Atlantic high pressure keeps us appropriately warm and muggy by early August standards for tomorrow into the weekend. Onshore flow will help air temperatures run in the upper 80s to low 90s each afternoon, while humidity will make it feel closer to the upper 90s and low 100s.
The aforementioned onshore flow keeps a chance of showers in the forecast Friday morning closer to the coast. Rain chances will migrate inland with time, with a few thunderstorms possible as the seabreeze pushes inland across the area during the afternoon and early evening hours. Saturday’s setup looks similar, too, though the NAM nest is a little less excited about morning showers. Sunday could be a little more active as what looks like a weak TUTT (tropical upper-tropospheric trough) whirls into the area from the east, helping to enhance shower and storm coverage across the area. Overall, the risk for severe weather remains low, but as always, lightning makes every thunderstorm dangerous. When thunder roars, go indoors!
Tropical update: Updated hurricane season outlooks from NOAA and Colorado State still paint an active picture
NOAA and Colorado State released updated projections for what we can expect from the rest of the 2022 hurricane season today. It’s been reasonably quiet to this point — just three named storms, including Colin which gave us a brief brush back in June. However, La Niña remains in place, sea surface temperatures remain quite warm, and ensemble guidance shows the pattern is showing signs of flipping as we head toward the climatologically busy part of the season from mid-August to early October. As a result, both seasonal forecast outfits continue to project another above-average season across the Atlantic. NOAA is predicting 14-20 named storms, with 6-10 of those becoming hurricanes. Three to five of those storms may become major hurricanes (Category 3+ on the Saffir-Simpson Wind Scale). Colorado State is projecting another 15 named storms on top of the three we’ve already had, with eight of those becoming hurricanes and four of them reaching Category 3 or higher.
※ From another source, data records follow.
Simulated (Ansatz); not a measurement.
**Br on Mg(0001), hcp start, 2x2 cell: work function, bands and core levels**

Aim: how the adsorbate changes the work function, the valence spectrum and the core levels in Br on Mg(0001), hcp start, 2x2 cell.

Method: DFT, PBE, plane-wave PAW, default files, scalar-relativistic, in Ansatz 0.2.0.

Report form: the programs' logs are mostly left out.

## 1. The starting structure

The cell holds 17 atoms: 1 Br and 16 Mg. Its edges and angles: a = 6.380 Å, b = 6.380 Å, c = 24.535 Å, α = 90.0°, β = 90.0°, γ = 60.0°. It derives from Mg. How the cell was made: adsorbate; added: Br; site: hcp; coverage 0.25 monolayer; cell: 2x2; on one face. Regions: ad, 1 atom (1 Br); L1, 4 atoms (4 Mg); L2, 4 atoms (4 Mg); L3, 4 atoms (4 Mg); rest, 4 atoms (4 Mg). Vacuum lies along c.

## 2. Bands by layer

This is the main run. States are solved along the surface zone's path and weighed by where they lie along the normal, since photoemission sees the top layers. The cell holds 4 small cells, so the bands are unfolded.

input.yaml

As always, seasonal outlooks do not take into account how many storms make landfall, simply how many form. Remember: It only takes one poorly-placed storm to make a season memorable for all the wrong reasons. Take advantage of the quiet time by reviewing your hurricane preparedness plan. It’ll be a lot less stressful now than when a storm is bearing down, that’s for sure.
The good news…
The good news, though? NHC has no areas of interest on the map going out five days. We love to see this map and hope it continues, but we’ve gotta be ready for when it lights up later this summer and into fall. For now, enjoy the quiet!